Question

The reaction of propene with $HOCl\left( {C{l_2} + HCl} \right)$with ethene proceeds through the intermediate
A. $C{H_3} - CHCl - C{H_2}^ +$
B. $C{H_3} - C{H^ + } - C{H_2} - OH$
C. $C{H_3} - C{H^ + } - C{H_2} - Cl$
D. $C{H_3} - CH\left( {OH} \right) - C{H_2}^ +$

Answer 1

The chemical reaction where propene is treated with $HOCl\;$gives a single molecule since it is an addition reaction. Since the $HOCl\;$is an electrophile, the addition reaction here is an electrophilic addition reaction. By the mechanism of addition reaction we can the intermediate of the product.

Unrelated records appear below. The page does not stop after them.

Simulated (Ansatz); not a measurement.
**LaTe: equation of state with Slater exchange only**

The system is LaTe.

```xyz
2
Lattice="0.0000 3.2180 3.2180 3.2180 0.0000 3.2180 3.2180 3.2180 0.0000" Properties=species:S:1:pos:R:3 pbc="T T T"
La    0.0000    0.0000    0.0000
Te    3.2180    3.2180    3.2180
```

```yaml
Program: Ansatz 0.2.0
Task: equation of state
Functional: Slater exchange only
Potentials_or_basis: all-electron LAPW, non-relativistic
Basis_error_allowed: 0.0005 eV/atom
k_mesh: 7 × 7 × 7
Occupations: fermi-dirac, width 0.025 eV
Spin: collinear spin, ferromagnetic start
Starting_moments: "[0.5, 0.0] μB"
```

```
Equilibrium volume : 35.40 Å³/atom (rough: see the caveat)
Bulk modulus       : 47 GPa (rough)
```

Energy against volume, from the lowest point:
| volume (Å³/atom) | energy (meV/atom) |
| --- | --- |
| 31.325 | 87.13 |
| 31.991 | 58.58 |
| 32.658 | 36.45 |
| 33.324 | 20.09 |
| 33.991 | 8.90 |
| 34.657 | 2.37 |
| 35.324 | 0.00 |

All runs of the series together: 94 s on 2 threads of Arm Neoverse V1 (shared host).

Complete step by step answer: We all know that electrophiles are electron deficient species that are attracted to an electron-rich center. Here, we have an electrophile which will react with propene in an electrophilic addition reaction. Let us look in $HOCl\;$ to its mechanism so that we can get its intermediate.
Electrophilic addition reactions are the characteristic reactions of alkene where $\pi$-electron clouds act as an electron rich site for the attack of electrophiles. So the electrophile $HOCl\;$will attack the $\pi$-electron cloud of propene. The chemical formula of propene is$C{H_3} - CH = {\text{C}}{{\text{H}}_2}$. The electrophile $HOCl\;$due to its charge separation they form as$H{O^{\delta - }} - C{l^{\delta + }}$. There occurs a small negative charge for $O{H^ - }$and positive charge for$C{l^ + }$.
Now, let us look at what happens in propene. The $\pi$-electron will change the electron distribution by rearrangement and the positive charged $C{l^ + }$will attack them forming
$C{H_3} - CH = {\text{C}}{{\text{H}}_2}\mathop {\mathop {\xrightarrow[{{\text{electrophilic}}\;{\text{addition}}}]{{H{O^{\delta - }} - C{l^{\delta + }}}}{\text{C}}{{\text{H}}_3} - {\text{CH}} + - {\text{C}}{{\text{H}}_2}}\limits_{} }\limits^{} - {\text{Cl}}$
The $C{H_3} - C{H^ + } - C{H_2} - Cl$ acts as an intermediate because the secondary carbocation is more stable in the process, that is why the positive charged $C{l^ + }$attacked at the end of the propene. Now this carbocation is attacked by $O{H^ - }$
$C{H_3} - C{H^ + } - C{H_2} - Cl\mathop \to \limits^{O{H^ - }} C{H_3} - CH\left( {OH} \right) - C{H_2} - Cl$
The final product obtained is the propylene chlorohydrin and the intermediate formed is$C{H_3} - C{H^ + } - C{H_2} - Cl$.

Hence, option (C) is correct.

Note: We should always keep in mind that the electrophile attacks depend upon the degree of accessibility of -electron, any factors that increase the electron density of the double bond will increase its reactivity towards electrophilic reagent. Electrophiles are known as electron lovers as well.